There's a little known anachronistic crowd out there, a small group -- only about two (plus) million of them -- who still have one love in common. It's a love that's passed from most people's minds, having waned in the 80's, died in the 90's, and virtually disappeared in the 00's. That love?
AM radio.
The beauty of radio has been far eclipsed by the dazzling, always-on smorgasbord of information that is the Internet. But most people, my generation being particularly at fault for this, have forgotten what it is to have dozens of choices -- mostly local -- that are founts of the one thing that the Internet is generally missing: the human factor. From Kasey Kasum to The Shadow to Rush Limbaugh to Art Bell, AM radio has become the dying soapbox of America's last technological generation.
A mass address system essentially encompassing hundreds of miles, AM Radio is the mono, old-school version of what XM and Sirius beam straight into your cars for fourteen ninety-five a month. It's broadcast audio: We still do it today. Like TiVo and TV, Podcasting is Radio with timeshift -- all the information and chatting, none of the waiting or scheduling. But Podcasting loses the luster of live, always-available DJs: Feel up to calling a man sitting in the middle of the Mojave at three in the morning? There's a decent chance you'll be heard by millions. Half of them believe that George Bush was secretly a reptilian plotting to take over Earth, but they'll hear you, dammit.

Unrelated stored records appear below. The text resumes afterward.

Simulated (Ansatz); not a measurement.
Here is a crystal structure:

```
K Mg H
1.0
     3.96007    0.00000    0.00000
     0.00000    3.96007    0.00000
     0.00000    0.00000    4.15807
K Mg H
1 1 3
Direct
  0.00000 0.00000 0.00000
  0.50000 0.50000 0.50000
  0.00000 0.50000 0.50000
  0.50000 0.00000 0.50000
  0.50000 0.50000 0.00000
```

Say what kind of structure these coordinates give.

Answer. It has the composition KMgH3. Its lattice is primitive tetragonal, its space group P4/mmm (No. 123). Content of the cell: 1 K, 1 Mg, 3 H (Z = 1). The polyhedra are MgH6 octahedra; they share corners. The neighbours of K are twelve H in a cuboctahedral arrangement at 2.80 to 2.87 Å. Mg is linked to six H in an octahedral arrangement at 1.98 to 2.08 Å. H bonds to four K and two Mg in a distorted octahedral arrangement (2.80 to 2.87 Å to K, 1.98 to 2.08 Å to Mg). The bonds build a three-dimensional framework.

It's the last easily accessible forum for Joe Public. Twitter and Blogging and emails are certainly gaining "in vogue" status on channels such as CNN, but they're all read by the same dry, well-hairstyled men and women that you see twenty-four hours out of the day. From NASCAR afficianado to former Top Gun pilot to San Franciscan transvestite, these cement-faced pundits transform any emotional plea into a short, slighty snide sound byte to be heard and forgotten in a matter of seconds.
But on AM you have a voice. Whether the station you're calling into has four listeners or four hundred thousand, your voice is most certainly behind the words you express, and your opinion is out -- bouncing off of clouds and solar radiation, drifiting through walls and under static. During the day, AM radio waves travel along the ground, but at night, broadcasts jump into the ionosphere and start "skywave" broadcasting -- allowing distant stations to be heard hundreds, maybe thousands of miles away.
84 WHAS out of Kentucky. 800 AM occasionally out of Montreal. Boston. Cleveland. In the dark of night, in the weaker stations, voices from all over mix and mingle in an overbearing static, arguing overtop of arguments and laughing overtop of tragedy. Small town voices fly the world for all to hear. Flip the dial, and when it focuses in, you never know where you'll be.